It was kept quiet - it is said nobody wanted to fuel tensions.
When Maori imposed a rahui, or ban, at Tinopai in 1997, which extended 15sq km, some fishermen defied it and threats were hurled in both directions.
These days, says Yardley, the local commercial fishers are fishing more carefully and considerately. He puts this down to education and community pressure.
But still outsiders come, dropping their nets and going away, leaving them in the water too long. The haul includes undersized and damaged fish, which Yardley says, are simply dumped.
"The problem comes in with the modern commercial fishing nets that we've got, they're quite indiscriminate in their catch, this is what upsets me. The nets are left lying around the harbour for long periods, because by law you can leave them for 18 hours, it's quite legal."
Kaipara Harbour was once New Zealand's busiest harbour. In the early days kauri timber and gum and flax were exported from here. But it was dangerous, with its high tides and shifting sandbars. It is a graveyard of shipwrecks.
After the timber and gum was depleted, the port was closed in the 1940s and dairy farming took over as the main industry, leaching contaminants into the water.

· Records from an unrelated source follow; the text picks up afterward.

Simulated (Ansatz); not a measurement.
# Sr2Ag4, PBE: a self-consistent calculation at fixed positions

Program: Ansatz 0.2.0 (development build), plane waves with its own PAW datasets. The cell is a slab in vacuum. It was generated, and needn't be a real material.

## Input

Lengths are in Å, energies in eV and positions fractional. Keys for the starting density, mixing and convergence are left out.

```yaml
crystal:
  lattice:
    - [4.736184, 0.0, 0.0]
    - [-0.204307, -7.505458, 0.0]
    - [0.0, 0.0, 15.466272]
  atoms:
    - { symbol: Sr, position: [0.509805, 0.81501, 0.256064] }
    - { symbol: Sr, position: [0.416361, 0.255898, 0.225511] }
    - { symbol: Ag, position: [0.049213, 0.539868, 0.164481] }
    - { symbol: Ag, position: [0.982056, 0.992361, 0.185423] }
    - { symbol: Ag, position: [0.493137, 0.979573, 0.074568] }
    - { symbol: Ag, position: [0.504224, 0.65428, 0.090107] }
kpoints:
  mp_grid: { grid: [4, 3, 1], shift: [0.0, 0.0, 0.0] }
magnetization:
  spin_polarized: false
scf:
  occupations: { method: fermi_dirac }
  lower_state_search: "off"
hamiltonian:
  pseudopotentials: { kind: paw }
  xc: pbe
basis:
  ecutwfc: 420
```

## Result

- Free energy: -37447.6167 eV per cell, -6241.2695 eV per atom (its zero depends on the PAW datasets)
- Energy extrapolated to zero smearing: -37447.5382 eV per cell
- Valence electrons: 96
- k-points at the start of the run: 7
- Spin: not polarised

The harbour was pretty much forgotten about, so much so that in the 1960s the Kaipara district was touted as an ideal spot for a nuclear power station.
The last group of British settlers arrived in the area in the 1860s, landing at Port Albert with a dream of building a great city. However, the dream faded when they encountered the tough environment.
Now locals fear the city is coming anyway, through housing developments. This, combined with the fish situation, frightens them.
"Kaipara's always been a bit of an economic backwater," says Christine Yardley.
"It's always been a place where people come in and take stuff out, from the gum in the early days to the fish now, to the sand, to whatever, without a lot of regard to the effect. It's time to turn that around."
The community has worked hard to address concerns about fish stocks. One man, Mikaera Miru, who lives in Tinopai, is credited with getting it started.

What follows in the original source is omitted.